Sunday, April 18, 2010

The Account-Form Scoresheet

Cross-posted at Weekly Scoresheet, for which I still want your scoresheets.

Most scoring systems endeavor to keep a chronological account of the game (at least in theory--only the Project Scoresheet system is purely linear, but one can reconstruct the game in order from a traditional scoresheet). However, what if one was only interested in recording the basic box score statistics of individual players, and not about preserving the game play-by-play?

For starters, you could certainly save a lot of paper. You could eliminate a lot of codes--there would be no need to record wild pitches, passed balls, balks, and the like (remember, I said basic box score statistics). It would be possible to describe each batter's plate appearance in just a few characters.
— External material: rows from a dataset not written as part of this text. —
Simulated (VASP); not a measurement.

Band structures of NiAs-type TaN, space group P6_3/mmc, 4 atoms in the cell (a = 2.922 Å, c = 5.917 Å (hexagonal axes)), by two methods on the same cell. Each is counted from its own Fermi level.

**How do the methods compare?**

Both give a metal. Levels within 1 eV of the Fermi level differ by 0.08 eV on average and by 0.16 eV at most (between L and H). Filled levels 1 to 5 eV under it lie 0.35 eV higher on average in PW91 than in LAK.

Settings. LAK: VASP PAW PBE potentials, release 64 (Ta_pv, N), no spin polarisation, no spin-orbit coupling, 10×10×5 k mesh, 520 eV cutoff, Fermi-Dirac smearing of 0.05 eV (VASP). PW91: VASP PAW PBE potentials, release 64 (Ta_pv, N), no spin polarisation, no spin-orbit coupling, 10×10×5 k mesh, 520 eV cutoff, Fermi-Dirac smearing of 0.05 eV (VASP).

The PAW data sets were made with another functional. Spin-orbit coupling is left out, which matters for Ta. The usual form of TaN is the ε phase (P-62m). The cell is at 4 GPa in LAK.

As is the case with so many other baseball topics, one can turn to Bill James for a creative idea about how to do this. In the 1983 Abstract, he introduced what he called the account-form box score. It was a box score that retained much of the data from a scoresheet, yet was compact enough to be printed in a space no larger than that devoted to traditional box scores.

I recently threw together a new scoresheet that records only the information necessary to create an account-form box score of a game. I made a few tweaks to James' coding system, but for the most part I just used it as is.

First, the ways to reach base:

S = single
D = double
T = triple
H = home run
W = walk
I = intentional walk
B = hit batter
E = error
f = fielder's choice (at end of code)

Three baserunning events are noted, by use of a lowercase letter after the on-base code:

s = steal
c = caught stealing
x = other out on base (That is charged to the runner, like a pickoff or out advancing when not forced. If the runner is retired on a force, no "x" is added).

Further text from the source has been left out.